There is a dominant theme among the publishing community right now – the need to diversify revenue.
It’s a hot topic at industry events this year, including the Digiday Publishing Summit I attended earlier this spring. There was palpable unease from many publishers after a year defined by platform changes drastically affected their revenue.
Instead of relying entirely on advertising revenue and the Facebook/Google duopoly, publishers are exploring revenue earned directly from their readers. Discussion around these potential revenue streams took many forms:
- Membership models
- Premium content
If publishers are to survive, diversification of revenue will be essential moving forward. With Little Things and Render Media both serving as stark reminders of the fate that awaits those who rely too heavily on platforms and digital advertising revenue, reader revenue is a particularly interesting answer.

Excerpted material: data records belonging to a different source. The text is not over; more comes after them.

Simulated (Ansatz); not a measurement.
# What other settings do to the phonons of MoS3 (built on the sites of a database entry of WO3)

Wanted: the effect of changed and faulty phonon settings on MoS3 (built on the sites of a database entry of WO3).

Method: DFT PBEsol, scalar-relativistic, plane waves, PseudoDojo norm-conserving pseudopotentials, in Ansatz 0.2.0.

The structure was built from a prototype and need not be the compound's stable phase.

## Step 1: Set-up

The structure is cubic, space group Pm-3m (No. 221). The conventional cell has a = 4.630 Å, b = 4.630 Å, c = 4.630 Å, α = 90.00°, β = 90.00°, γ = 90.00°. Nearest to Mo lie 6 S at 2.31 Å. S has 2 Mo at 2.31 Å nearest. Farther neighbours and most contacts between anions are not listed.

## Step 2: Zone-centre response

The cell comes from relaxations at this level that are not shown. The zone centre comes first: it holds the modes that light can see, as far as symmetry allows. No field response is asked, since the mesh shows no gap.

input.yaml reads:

It is clear that reader revenue could be impactful. It is considerably less clear how publishers can make the shift.
To help, we’ve put together three questions to ask yourself as you discuss reader revenue:
1. What type of reader revenue product would work best for me?
Let your brand and content guide you! Find what feels the most natural as an extension of what you’re already doing. Maybe a premium content offering is a better fit than a metered paywall.
2. How would I support this as an organization?
Make sure you have a team or person who is willing to take point on growing reader revenue. Managing and growing this new relationship with your readers might require new technology investments, the forming of new teams internally, and the creation of new positions.
3. How can I use my own data to fuel my reader revenue program?
The various ways individual readers engage with your content provides a wealth of data that can help you test, learn, and optimize the program. The key is to collect all of this rich data at the individual reader level, segment readers into audiences based on a combination of attributes, preferences, and behaviors, and then deliver relevant and engaging experiences across all touchpoints. For example, you might collect behavioral data such as activity frequency to identify your most loyal readers, and then target them with personalized messaging for premium content offers based on each of their content preferences.
As the year continues, we’ll see more and more publishers begin to focus on reader revenue. Take existing examples as inspiration, use the questions above, and make something great!